“The quality of mercy is not strained, it falleth like the gentle rain from heaven,” Shakespeare tells us in the Merchant of Venice. But what is the quality of mercy? Is it simply compassion shown to an offender or victim of misfortune as Webster tells us?
The word mercy occurs 134 times in the King James translation of the Bible. If you count other forms of the word such as mercies and merciful, the total references are 216. The majority of these, 151, are found in the Old Testament and 71 of these are in the book of Psalms. Clearly the concept of God as merciful is an important one in the Old Testament. But this mercy is more than forgiveness of wrong doing.

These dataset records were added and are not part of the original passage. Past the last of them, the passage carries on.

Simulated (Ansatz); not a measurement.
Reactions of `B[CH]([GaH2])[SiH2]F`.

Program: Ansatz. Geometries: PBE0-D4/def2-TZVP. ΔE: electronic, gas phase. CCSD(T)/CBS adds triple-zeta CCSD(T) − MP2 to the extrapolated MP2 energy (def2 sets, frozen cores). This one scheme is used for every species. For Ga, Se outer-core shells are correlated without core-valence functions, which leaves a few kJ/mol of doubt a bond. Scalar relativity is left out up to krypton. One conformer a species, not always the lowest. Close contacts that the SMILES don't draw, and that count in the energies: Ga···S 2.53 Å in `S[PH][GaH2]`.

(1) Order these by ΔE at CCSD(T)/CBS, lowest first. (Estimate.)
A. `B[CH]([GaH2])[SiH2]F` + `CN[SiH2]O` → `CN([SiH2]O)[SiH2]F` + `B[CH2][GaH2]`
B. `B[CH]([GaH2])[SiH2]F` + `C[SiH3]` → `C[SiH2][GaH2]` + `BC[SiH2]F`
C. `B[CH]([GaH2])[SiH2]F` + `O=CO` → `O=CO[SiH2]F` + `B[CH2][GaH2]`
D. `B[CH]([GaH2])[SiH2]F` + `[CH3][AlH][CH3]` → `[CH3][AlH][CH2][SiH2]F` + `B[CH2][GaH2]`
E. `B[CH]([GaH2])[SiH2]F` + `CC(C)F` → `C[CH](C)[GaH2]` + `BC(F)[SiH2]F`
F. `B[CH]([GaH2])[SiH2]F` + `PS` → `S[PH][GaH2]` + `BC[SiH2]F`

The Hebrew word for mercy, hesed, is translated as steadfast love in the Revised Standard Version of the Bible. Hesed implies more than mercy, it’s the covenant love of God for God’s people. It is God’s amazing grace, God’s crazy love for God’s people. Not because of any merit on our part or that we earned it. God gives it freely.
The writer of Psalm 118 knows his need for mercy. He was in desperate straits and was saved by God’s love. Thus he pours out his words of praise and thanksgiving beginning with a litany of praise: “O give thanks to the Lord for he is good; his mercy/steadfast love endures forever.” (1) The phrase, “his mercy/steadfast love endures forever,” is repeated four times at the beginning and concludes the psalm (verses 1-4 and 29).
The psalmist praises God for rescuing him, “Out of my distress I called on the Lord; the Lord answered me and set me free.” (5) We don’t know what had caused his distress, just that he was rescued. In verses 10-14 he talks about being surrounded by enemies. Using beautiful imagery he states, “They surrounded me like bees, they blazed like a fire of thorns, in the name of the Lord I cut them off.” (12) God kept him safe and gave him victory in battle.
In verses 15-18, he sings a song of praise. Even though he suffered, he was saved from death. “The Lord has chastened me sorely, but he has not given me over to death.” (18)
Verses 22-24 are recited triumphantly on Easter as we celebrate God’s victory over death and how Jesus, who was rejected, is the cornerstone of God’s church. “The stone which the builders rejected has become the chief cornerstone. This is the Lord’s doing; it is marvelous in our eyes. This is the day which the Lord has made, let us rejoice and be glad in it.”
The writer was rejected by others, one of the lowly, yet he was raised up by God’s love and made part of the very foundation of God’s people. Just as the Hebrew people were once rejected, a nation of shepherds with no status in the eyes of the world, God, in his mercy chose them to be his people, a holy nation. And so the psalmist rejoices, this is the day the Lord has made!
The psalm concludes with words of praise and thanksgiving: “You are my God, and I will give thanks to you; you are my God, I will extol you. O give thanks to the Lord, for he is good; for his steadfast love endures for ever!” (28-29)
The psalm is the last of the Hallel. A hymn of thanksgiving, it was a favorite of Martin Luther who claimed it as “his” psalm. This psalm can easily be claimed by all. All of us have been rescued by God’s great mercy. God’s steadfast love is reason to rejoice. God’s mercy extends to those who have been rejected; God’s love is for those who are lowly and downcast.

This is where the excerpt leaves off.